The Maserati A6G Zagato (chassis 2102) was the second car built. It was retained by the factory for two years for testing and race work. No less than Stirling Moss and Denis Jenkinson used it as a reconnaissance car for the 1956 Mille Miglia. Jenkinson wrote that by the time they got in the car it had been around the 1,000 mile course seven times in the hands of various drivers in preparation for the race.
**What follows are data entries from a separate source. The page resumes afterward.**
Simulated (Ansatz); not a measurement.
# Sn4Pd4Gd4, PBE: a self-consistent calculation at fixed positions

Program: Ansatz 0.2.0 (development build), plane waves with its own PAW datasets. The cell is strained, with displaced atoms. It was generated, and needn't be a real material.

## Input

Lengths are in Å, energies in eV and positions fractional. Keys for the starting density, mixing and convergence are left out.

“I handed the car over to Moss, the only consolation being that I would now be able to see how well it could go, and we returned to Brescia for an early night. On the Monday morning we left Brescia at 05:54 a.m., our starting time in the race, in order to get some appreciation of the sun conditions at that hour. Without exceeding 5,500 rpm (98 mph), we soon discovered that we were averaging a higher speed round the course than we had done in practice last year with a 300SL Mercedes-Benz when using a maximum of 130 mph, the reason being that the little Maserati was so much more manageable. It could be flicked from side to side of the road with the minimum of effort, and in and out the traffic with very little space required, while the gearbox would keep the revs up.”

Unfortunately, the actual race didn’t go well for Moss and Jenkinson. The car they were assigned (another Maserati Zagato) officially retired with “brake failure”. What actually happened is that the brake pedal snapped off!